Yesterday, Maud posted about Charlotte Brontë's opinion of Jane Austen. Brontë's impatience with Austen has always made me smile. They're such different writers: the former with her passionate yet contained wildness, the latter with her sharp gaze and sly wit. I wonder what Austen would've thought of Jane Eyre?
Also...
On this day in 1853, stirred by a reading of Charlotte Brontë's latest novel, Villette, William Makepeace Thackeray recorded these thoughts in his diary:
"The poor little woman of genius! The fiery eager brave tremulous homely-faced creature! I can read a great deal of her life as I fancy her in her book, and see that rather than have fame, rather than any other earthly good or mayhap heavenly one she wants some Tomkins or another to love her and be in love with. But you see she is a little bit of a creature without a penny worth of good looks, …and no Tomkins will come. You girls with pretty faces… will get dozens of young fellows fluttering about you – whereas here is one genius, a noble heart longing to mate itself and destined to wither away into old maidenhood with no chance to fulfil the burning desire."

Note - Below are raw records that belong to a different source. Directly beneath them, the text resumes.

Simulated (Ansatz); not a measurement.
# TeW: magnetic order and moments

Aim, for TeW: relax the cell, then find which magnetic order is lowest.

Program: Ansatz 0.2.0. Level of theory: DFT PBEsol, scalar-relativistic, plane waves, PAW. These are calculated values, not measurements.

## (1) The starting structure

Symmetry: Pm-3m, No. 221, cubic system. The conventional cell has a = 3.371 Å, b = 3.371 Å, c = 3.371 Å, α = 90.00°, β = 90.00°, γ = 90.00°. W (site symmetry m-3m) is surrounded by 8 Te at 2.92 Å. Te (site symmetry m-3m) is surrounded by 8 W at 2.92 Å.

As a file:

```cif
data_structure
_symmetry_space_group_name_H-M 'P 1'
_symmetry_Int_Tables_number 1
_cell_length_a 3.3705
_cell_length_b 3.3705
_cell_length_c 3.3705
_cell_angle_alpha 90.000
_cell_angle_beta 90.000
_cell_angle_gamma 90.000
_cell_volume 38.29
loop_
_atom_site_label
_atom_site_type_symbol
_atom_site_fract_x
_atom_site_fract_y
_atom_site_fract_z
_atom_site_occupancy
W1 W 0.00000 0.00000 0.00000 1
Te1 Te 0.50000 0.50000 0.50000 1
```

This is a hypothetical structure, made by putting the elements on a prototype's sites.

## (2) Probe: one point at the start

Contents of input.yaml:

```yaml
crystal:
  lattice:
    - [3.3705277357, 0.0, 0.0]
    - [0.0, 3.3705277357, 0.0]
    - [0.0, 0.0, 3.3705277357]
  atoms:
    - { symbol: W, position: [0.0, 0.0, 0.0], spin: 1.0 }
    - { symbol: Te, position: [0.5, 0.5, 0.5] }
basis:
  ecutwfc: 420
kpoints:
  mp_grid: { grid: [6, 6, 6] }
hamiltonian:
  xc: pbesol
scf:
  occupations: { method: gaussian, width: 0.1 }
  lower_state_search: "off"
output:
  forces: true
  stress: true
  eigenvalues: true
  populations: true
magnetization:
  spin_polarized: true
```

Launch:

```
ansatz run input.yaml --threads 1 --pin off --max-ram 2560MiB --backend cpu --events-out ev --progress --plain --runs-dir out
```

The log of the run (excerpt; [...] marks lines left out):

Thackeray had met Brontë, but he could not have known that she had rejected a marriage proposal from Arthur Bell Nicholls three months previously. When Nicholls proposed a second time, in April, 1854, he was accepted, though Brontë died within a year of their marriage.
Hmph. Although I know why she defended him, sometimes you gotta wonder. (Then again, that could be my chronological snobbery talking.)